We briefly mention an alternative reduction that can be used to establish the above undecidability result. Not all undecidability proofs are equivalent, as each proof may offer different insights into the kind of approximations and simplifications that can be used to tackle an undecidable problem. It is known that it is undecidable if the languages defined by two arbitrary context-free grammars have a nonempty intersection [Hopcroft and Ullman 1979, Theorem 8.10]. Given a context-free grammar [G.sub.1], the grammar can be encoded as a process as follows: represent each terminal of the grammar by an entry; represent each nonterminal of the grammar by a procedure consisting of a multiway conditional statement consisting of a branch for every production of that nonterminal. The branch encodes the right-hand side of the corresponding production, encoding the occurrence of a terminal by an invocation of the corresponding entry, and encoding the occurrence of a nonterminal by a call to the corresponding procedure. Execution of any (context-sensitive) path from the start vertex to the exit vertex of a procedure results in a sequence of entry invocations that "belongs" to the language defined by the nonterminal corresponding to the procedure. Conversely, for any string in the language defined by the nonterminal, there exists a (context-sensitive) path from the start vertex to the exit vertex of the procedure whose execution results in the corresponding sequence of entry invocations. Thus, the "entry invocations" performed by the procedures of the above process correspond to the languages defined by the nonterminals of [G.sub.1]. Dually, one can encode a context-free grammar [G.sub.2] by a system of procedures that perform a sequence of "entry acceptances" corresponding to the languages defined by the nonterminals of [G.sub.2]. Thus, it is straightforward to define a program consisting of two processes that will terminate successfully if and only if the languages defined by the two given context-free grammars have a nonempty intersection.

4. DISCUSSION

It is well known that "precise static program analysis" is impossible (e.g., through connections to the halting problem). The result established in this article, however, says more than that, and we briefly elaborate on this issue here.

All static program analysis algorithms combat undecidability by working with a nonstandard semantics of programs, which serves as an abstraction or approximation of the standard semantics of programs [Kildall 1973; Cousot and Cousot 1977]. Given a nonstandard semantics, one can talk of the most precise analysis with respect to that semantics, referred to as the collecting interpretation with respect to the nonstandard semantic, or the meet-over-all-paths solution [Kildall 1973]. (We are being somewhat loose with our terminology here for the sake of brevity.) One question that arises in designing static analysis algorithms is what kind of approximations one must make in the nonstandard semantics to guarantee that the most precise analysis with respect to that semantics is computable.

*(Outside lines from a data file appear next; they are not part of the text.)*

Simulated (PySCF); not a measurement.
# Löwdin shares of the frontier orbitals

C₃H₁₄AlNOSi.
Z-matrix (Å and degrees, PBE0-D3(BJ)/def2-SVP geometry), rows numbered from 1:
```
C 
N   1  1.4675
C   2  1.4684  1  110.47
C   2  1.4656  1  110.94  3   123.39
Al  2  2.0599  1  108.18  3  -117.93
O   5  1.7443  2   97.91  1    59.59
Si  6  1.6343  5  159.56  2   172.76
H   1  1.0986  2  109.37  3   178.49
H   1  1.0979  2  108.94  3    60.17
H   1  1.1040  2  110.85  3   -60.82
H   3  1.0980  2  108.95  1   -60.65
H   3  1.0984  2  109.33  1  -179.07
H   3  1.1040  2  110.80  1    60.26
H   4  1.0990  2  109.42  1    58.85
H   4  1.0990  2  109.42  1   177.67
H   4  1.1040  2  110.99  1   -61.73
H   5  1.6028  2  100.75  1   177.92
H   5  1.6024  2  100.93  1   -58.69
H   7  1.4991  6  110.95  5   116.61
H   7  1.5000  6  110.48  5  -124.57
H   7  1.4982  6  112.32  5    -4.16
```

Consider procedureless sequential programs. If the set of program states in the nonstandard semantics is finite (or, in Kildall's formalism, if the "lattice" is finite), then the most precise analysis with respect to the semantics is computable (using iterative techniques, for example).

In the presence of (potentially recursive) procedures, the program's state, in the standard semantics, consists of two components, one of which is the "call stack." We will refer to the second component of the program state as the "global state," for the lack of a better term. (Note that the "call stack" is only a sequence of procedures; if the procedures have local variables, we consider them part of the "global state.") One can construct nonstandard semantics that approximate the global state without approximating the call stack. The set of program states in such a nonstandard semantics is infinite, since the call stack can grow unbounded. Interestingly, the most precise analysis with respect to such a nonstandard semantics is still computable as long as the set of global states in the nonstandard semantics is finite (as shown by Sharir and Pneuli [1981]). Such analyses are precise with respect to the calling-context and are referred to as context-sensitive analyses.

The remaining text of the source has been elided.